One observation is that, with respect to Hausdorff topology, one can show that for a Hausdorff topological space $X$, it is compact if and only if the projection

\[X\times Y\to Y\]

is closed where $Y$ is any topological space, and a closed map means that the image of closed sets are closed. It is like a dual notion for continuous maps. Now in this situation of course we have the product topology on $X\times Y$, but it needs not be so for varieties. One direction of the statement (the “if” part, compactness implies closed projection) is just the tube lemma, the other direction (the “only if” part, non-compactness implies non-closed projection) is more complicated to prove, interested reader can find a lot of reading material online.

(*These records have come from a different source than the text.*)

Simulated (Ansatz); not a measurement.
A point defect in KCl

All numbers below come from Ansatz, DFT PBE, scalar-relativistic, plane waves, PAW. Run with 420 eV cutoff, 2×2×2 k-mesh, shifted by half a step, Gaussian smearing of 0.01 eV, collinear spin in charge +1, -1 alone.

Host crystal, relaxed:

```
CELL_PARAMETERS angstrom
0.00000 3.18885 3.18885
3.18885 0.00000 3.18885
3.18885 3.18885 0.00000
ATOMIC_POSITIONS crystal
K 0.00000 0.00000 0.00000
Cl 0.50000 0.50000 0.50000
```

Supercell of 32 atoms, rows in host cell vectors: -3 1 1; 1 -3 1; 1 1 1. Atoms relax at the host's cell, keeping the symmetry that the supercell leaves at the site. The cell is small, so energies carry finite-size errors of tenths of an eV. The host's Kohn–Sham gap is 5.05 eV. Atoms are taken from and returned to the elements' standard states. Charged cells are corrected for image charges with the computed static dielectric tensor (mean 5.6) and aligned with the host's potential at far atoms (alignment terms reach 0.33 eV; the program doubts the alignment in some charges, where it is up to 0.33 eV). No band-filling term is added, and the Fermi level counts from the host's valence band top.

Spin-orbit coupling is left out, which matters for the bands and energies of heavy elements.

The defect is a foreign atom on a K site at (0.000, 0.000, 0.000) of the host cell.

So we take this as the definition of completeness. An algebraic variety is complete if the projection $\pi : X\times Y\to Y$ is closed for any algebraic variety $Y$. That is, if $Z \subset X\times Y$ is closed, then $\pi(X)\subset Y$ is closed.

The first thing we want to show is that, by this definition, the projective space is complete. This is somehow the main reason we defined this notion.

First one can prove that the map

\[\pi: \mathbb{P}^{n} \times \mathbb{P}^{m} \to \mathbb{P}^{m}\]

is closed. If $Z\subset\mathbb{P}^{m}\times\mathbb{P}^{n}$ is closed, then the condition $a\notin Z$ is open. Remember that we want to enter $\mathbb{P}^{m}$ by any algebraic variety, but now we only start with $\mathbb{P}^{m}$. The map simply takes

\[(x,y)\mapsto y, \quad x \in \mathbb{P}^{n},\, x \in \mathbb{P}^{m}.\]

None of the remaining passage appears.